Readers of our entertainment law blogs who are football fans obviously know what we’re alluding to at The Law Offices of Barry K. Rothman when we refer to the Big Game. That 50-year-plus annual American spectacle is more commonly termed the Super Bowl. Legions of Los Angeles area residents are likely taking a special interest in the game this year, with the LA Rams vying for the title.
So-called Super Sunday is the virtual Holy Grail for the network airing the contest, as well as for legions of business advertisers happy to fork over $1 million or more for a 60-second ad.
And, oh yes, the National Football League stands to rake in a bit of cash from the handful-plus of television hours devoted to the extravaganza (e.g., a reported $1 billion-plus alone just from the network).
League officials jealously guard those dollars, which means that the NFL is like a focused team of Doberman Pinschers when it comes to safeguarding its Super Bowl name and other trademarked property linked with it.
To wit: Use that name in an ad or promotion without first dealing with the NFL and expect a quick visit from league attorneys. Make even an arguably cryptic reference to anything Bowl-linked in that context and expect the same.

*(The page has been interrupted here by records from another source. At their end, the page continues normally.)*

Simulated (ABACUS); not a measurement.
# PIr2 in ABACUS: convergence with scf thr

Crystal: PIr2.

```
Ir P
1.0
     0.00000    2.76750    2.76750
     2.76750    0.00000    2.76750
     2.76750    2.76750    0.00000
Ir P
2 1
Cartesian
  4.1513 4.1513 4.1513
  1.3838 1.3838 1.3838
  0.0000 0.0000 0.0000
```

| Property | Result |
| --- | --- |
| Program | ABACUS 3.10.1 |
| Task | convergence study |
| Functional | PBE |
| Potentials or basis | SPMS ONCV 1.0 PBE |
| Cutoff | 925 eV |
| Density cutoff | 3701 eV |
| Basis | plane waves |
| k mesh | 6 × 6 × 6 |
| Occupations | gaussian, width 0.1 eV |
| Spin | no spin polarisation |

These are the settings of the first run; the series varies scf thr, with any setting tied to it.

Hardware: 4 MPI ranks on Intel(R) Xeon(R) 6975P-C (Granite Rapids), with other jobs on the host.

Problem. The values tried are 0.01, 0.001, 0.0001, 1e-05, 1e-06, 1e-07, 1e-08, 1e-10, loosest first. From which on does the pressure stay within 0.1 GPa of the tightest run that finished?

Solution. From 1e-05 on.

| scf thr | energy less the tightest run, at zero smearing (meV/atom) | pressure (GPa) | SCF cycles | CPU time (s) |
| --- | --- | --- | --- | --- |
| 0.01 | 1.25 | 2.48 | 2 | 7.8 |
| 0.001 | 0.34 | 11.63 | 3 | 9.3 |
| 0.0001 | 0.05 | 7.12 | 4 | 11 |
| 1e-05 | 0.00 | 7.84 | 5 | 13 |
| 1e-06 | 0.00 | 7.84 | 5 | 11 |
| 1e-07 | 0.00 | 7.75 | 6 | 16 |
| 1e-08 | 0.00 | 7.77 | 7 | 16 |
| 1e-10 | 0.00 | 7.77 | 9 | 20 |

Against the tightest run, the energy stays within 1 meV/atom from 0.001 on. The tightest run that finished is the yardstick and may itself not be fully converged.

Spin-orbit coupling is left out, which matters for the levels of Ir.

A recent article on the Super Bowl and its apex position in sports advertising makes the obvious point that that “the NFL is extremely aggressive in protecting its golden goose from [efforts to] trade off the goodwill associated with the game.”
Indeed, the league once sent a cease-and-desist letter to a local church group showing the game and charging a mere three bucks to viewers to cover snack outlays.
Here’s a word of advice: Go ahead and invite people over to the house to watch the Big Game this Sunday (that usage remains free for public use). Just don’t charge them or connect anything you do to the contest, absent the league’s permission. Otherwise you might get an unwanted knock on the door by halftime.